To find the number of trailing zeros in $100!$ (100 factorial), we need to determine how many times the number $10$ is a factor in the product $1 \times 2 \times 3 \times \dots \times 100$.

### Logical Deduction

1.  **Prime Factorization of 10**:
    A trailing zero is produced by a factor of $10$. Since $10 = 2 \times 5$, we need to count the number of pairs of prime factors $(2, 5)$ in the prime factorization of $100!$.

2.  **Counting Factors of 2 and 5**:
    In any factorial $n!$, the prime factor $2$ appears much more frequently than the prime factor $5$ (because every even number contributes a factor of 2, while only multiples of 5 contribute a factor of 5). Therefore, the number of pairs of $(2, 5)$ is limited by the number of factors of $5$.
    
    To find the number of trailing zeros, we simply need to count the total number of times the prime factor $5$ appears in the prime factorization of $100!$.

3.  **Legendre's Formula**:
    The number of times a prime $p$ divides $n!$ is given by Legendre's Formula:
    $$ E_p(n!) = \sum_{k=1}^{\infty} \left\lfloor \frac{n}{p^k} \right\rfloor $$
    Where $\lfloor x \rfloor$ is the floor function (the greatest integer less than or equal to $x$).

    Here, $n = 100$ and $p = 5$. We calculate the terms until $5^k > 100$.

### Step-by-Step Calculation

*   **Step 1**: Count multiples of $5^1 = 5$.
    $$ \left\lfloor \frac{100}{5} \right\rfloor = 20 $$
    (These are 5, 10, 15, ..., 100. There are 20 such numbers.)

*   **Step 2**: Count multiples of $5^2 = 25$.
    $$ \left\lfloor \frac{100}{25} \right\rfloor = 4 $$
    (These are 25, 50, 75, 100. These numbers contribute an *additional* factor of 5 because they are divisible by 25.)

*   **Step 3**: Count multiples of $5^3 = 125$.
    $$ \left\lfloor \frac{100}{125} \right\rfloor = 0 $$
    (Since $125 > 100$, there are no multiples of 125 in the range.)

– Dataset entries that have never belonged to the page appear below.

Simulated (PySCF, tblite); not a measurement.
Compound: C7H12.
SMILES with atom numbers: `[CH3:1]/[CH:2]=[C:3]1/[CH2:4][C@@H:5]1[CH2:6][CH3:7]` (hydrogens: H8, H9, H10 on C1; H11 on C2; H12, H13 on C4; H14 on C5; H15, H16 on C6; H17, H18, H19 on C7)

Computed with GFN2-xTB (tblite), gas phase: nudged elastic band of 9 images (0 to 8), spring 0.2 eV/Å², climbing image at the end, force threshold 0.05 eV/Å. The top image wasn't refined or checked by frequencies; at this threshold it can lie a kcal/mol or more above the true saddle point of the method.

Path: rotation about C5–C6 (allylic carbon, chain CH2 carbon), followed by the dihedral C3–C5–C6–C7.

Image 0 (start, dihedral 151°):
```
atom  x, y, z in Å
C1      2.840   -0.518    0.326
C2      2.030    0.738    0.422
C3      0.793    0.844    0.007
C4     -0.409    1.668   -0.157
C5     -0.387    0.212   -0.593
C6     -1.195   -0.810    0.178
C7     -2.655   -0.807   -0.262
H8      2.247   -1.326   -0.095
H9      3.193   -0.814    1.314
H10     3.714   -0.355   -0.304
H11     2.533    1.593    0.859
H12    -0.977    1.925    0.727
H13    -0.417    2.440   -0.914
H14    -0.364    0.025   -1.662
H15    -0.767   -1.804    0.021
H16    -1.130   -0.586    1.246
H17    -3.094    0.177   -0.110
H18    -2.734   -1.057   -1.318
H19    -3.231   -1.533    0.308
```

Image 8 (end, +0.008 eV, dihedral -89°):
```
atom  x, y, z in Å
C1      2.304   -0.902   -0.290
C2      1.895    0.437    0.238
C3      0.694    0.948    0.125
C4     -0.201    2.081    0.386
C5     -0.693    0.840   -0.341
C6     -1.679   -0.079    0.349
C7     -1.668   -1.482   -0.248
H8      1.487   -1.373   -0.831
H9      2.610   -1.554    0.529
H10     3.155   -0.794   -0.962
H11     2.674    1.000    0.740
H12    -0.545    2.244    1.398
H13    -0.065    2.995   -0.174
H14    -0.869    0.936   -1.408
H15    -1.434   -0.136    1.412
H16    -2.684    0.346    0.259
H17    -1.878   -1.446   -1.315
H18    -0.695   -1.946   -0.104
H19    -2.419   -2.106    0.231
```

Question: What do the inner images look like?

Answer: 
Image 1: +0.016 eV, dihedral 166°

*   **Step 4**: Sum the counts.
    $$ \text{Total factors of 5} = 20 + 4 + 0 = 24 $$

Since there are 24 factors of 5 and plenty of factors of 2 to pair with them, there are exactly 24 pairs of $(2, 5)$, resulting in 24 trailing zeros.

### Final Conclusion

The number of trailing zeros in $100!$ is **24**.